Reviews for Toy Wizard
the-darker-side-of-things chapter 11 . 11/7/2016
I Love it
Emmaline341 chapter 11 . 8/13/2013
I love this story. It is soo dark. Hope you continue it some day.
Thanks for starting it, it is an interesting idear.

-x-
Angel.chexmex chapter 11 . 4/2/2013
I like your crazy Harry. He is sooo amusing
Mashkai30 chapter 11 . 1/25/2013
Lovely story! I like it thus far and am looking forward to more. Thanks for sharing!
juia chapter 11 . 1/17/2013
This is an awesome fanfic. please update soon!
juia chapter 3 . 1/17/2013
Ahh... How I love insanatiy! It makes the world go round and round and round... WEEE!
ao3lover101 chapter 11 . 1/12/2012
I really love the way this is going, and I think it is incredibly well written. I look forward to your next post eagerly.

-Alexi Naori
Ie-maru chapter 11 . 5/12/2011
interesting
to lazy to think of a name chapter 11 . 10/8/2010
I REALLY LOVE THIS STORY! I'VE ALWAYS LOVE AN INSANE HARRY! UPDATE PLEASE!
MooSaidTheLiar chapter 11 . 6/13/2010
Harry, you psychotic little man, you. I love how you've portrayed him - he's so fun loving and juvenile with logic that stumps even 'Mione.

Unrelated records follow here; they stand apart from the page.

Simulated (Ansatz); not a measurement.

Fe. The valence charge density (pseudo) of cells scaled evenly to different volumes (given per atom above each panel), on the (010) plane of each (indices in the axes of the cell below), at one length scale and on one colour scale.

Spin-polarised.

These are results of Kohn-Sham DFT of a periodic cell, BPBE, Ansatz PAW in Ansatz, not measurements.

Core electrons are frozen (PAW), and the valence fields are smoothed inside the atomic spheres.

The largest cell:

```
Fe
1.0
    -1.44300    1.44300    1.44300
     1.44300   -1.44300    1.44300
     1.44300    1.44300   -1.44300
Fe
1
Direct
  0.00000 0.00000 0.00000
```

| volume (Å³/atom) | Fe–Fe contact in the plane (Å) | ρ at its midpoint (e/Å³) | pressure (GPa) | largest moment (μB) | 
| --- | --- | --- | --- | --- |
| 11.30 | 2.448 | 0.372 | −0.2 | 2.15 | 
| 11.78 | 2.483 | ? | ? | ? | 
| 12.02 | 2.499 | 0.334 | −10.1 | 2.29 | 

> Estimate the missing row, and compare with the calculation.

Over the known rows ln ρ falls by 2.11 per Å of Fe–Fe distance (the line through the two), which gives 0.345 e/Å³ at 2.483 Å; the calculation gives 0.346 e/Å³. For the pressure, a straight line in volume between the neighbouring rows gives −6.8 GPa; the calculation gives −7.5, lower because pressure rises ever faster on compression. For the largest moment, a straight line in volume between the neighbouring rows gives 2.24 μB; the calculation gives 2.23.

I love the plot and the idea of it but there are a lot of spelling mistakes. You should find a beta for your next chapters (if there will be more - December was a long time ago my friend! one who'll recognize the difference between "were" and "we're" or find the words you mean to put in but find something that sounds or looks similar.

Keep up the good work! And please don't abandon it - it has unlimited potential.
stoplightgodess chapter 11 . 1/4/2010
I have decided that I really, really like insane and powerful harry. _ Thank you for the introduction to a wonderful char.
dead feather chapter 11 . 1/3/2010
I read it all the way to here. I like where it's going. Grammar is still bugging me. No is No and it's not Know, you know?

IN any case, this changed. The first chapters seemed carefully planned and the characterisations were hilarious. Especially this luna lika Harry. But then it all went south. It's like:

Harry met Nevil. 'I'm a great warrior' Nevill said. The great warrior followed Harry and now was in a good mood.

You can't just say something is something and then that person doesn't act right. They have to grow into the part or at least act accordingly.

I was surprised that not more people commented on Snape's healing or that they allow Harry to wonder when they know nothig about him basically. Or that no one has even mentioned the weird spell they did to bring him here.
dead feather chapter 4 . 1/3/2010
Alright. I really like this idea. I've seen it before but you do it great, differently. It's interesting. BUT the grammar errors are getting to me. And hey, i'm not native speaker so they have to be really an eyesore for me to catch them. I just can't read this when in every sentence I have to think what does this word mean?..

And please say you won't use dark, bold underlines everytime voldemort thinks of himself in the future. Very awful to read.
dead feather chapter 3 . 1/3/2010
Okay, Crazy Harry is fun but your typos made me smile as well.

'they pulled Harry out of his demotion'

'Voldemort is sitting on his frown' :)

Good story idea, characters seem to be okay, some humour in it. A beta would help a lot with the grammar. :)
hpets chapter 11 . 12/13/2009
you loon, great chapter hope you find time to write more and of course have a wonderful christmas :D.